There are any number of ways to look at the New York Mets in 2023, but the one that will linger is how they turned Steve Cohen's dreams of winning a World Series for his father-in-law into three prospects and $110 million in future salaries to two guys who aren't even Mets any more. That, children, is elite level financial planning, with the two main tools being tall buildings and open windows.
In the last several days, Cohen's two splashiest signings as the Mets' owner and the keeper of Comrade Roth's most benighted hallucinations, Max Scherzer and Justin Verlander, have been turned into de facto Texans—Scherzer as a Ranger and Verlander as an Astro. So eager, in fact, were the Mets to decouple themselves from Cohen's signature acquisitions that they convinced Cohen to pay the pitchers that much money to be ex-Mets in the future.
It's a lesson all owners learn face-first—the splashiest signings usually imply nothing but wet clothes and ruined backyard furniture. Cohen, whose business dealings have occasionally come with a measure of legal and ethical shithousery, just found out the hard way that 40-year-old pitchers do not come with receipts, and unless the three young'uns they got in the Scherzer and Verlander deals, plus the two teenagers they got from Miami for 38-year-old reliever David Robertson last week, are all future Elly De La Cruzes, Cohen learned the expensive lesson that money certainly IS an object after all. In all, they moved six veterans for eight futures and bought the rights to a better farm system.
There is, of course, no greater love than that of a billionaire who needs people to see him burning money, but that stops being such a hoot when the hauling charge to be rid of those fun acquisitions hits nine digits. Cohen, whose early M.O. is as America's answer to the Saudi PIF fund, will have a much harder time convincing himself that Drew Gilbert, Ryan Clifford and Luisangel Acuña were worth the $110 million he will throw at Scherzer and Verlander just to be rid of them. They may bring him to a new realization about how to build a team, but prospects are so much less exact than just negotiating deals by saying, You sure you don't want more? Buying long resumes with humans attached to the paperwork is so much easier and so much less fuss, but only the one time.
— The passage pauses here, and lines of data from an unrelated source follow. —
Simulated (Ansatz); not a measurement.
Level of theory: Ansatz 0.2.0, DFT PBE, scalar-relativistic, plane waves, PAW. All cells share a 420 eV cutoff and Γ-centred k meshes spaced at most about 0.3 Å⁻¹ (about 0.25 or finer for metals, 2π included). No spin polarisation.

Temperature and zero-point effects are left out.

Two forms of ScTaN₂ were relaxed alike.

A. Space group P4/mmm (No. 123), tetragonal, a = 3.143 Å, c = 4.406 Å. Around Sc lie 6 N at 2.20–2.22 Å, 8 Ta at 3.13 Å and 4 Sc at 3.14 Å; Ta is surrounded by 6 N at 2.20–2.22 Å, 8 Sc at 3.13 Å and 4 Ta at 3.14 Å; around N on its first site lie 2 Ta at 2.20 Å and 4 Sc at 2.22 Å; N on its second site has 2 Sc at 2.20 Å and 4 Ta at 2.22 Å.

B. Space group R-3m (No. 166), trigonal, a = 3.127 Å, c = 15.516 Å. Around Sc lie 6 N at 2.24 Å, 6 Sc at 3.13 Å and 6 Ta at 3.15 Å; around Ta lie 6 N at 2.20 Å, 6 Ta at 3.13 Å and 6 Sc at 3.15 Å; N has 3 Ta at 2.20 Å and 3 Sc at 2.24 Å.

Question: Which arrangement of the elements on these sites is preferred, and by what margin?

Cohen now begins the transition to the next phase of his ownership, the one in which he decides not to be Santa Claus in February and stops fretting about whether his father-in-law gets to ride in a parade before he turns in his paperwork. Max Scherzer already spilled the beans on that, telling The Athletic's Ken Rosenthal that he was told by GM Billy Eppler that the money faucet is being turned off, at least for the time being:
“I talked to Billy,” Scherzer told The Athletic. “I was like, ‘OK, are we reloading for 2024?’ He goes, ‘No, we’re not. Basically our vision now is for 2025-2026, ‘25 at the earliest, more like ‘26. We’re going to be making trades around that.’
“I was like, ‘So the team is not going to be pursuing free agents this offseason or assemble a team that can compete for a World Series next year?’ He said, ‘No, we’re not going to be signing the upper-echelon guys. We’re going to be on the smaller deals within free agency. ‘24 is now looking to be more of a kind of transitory year.'"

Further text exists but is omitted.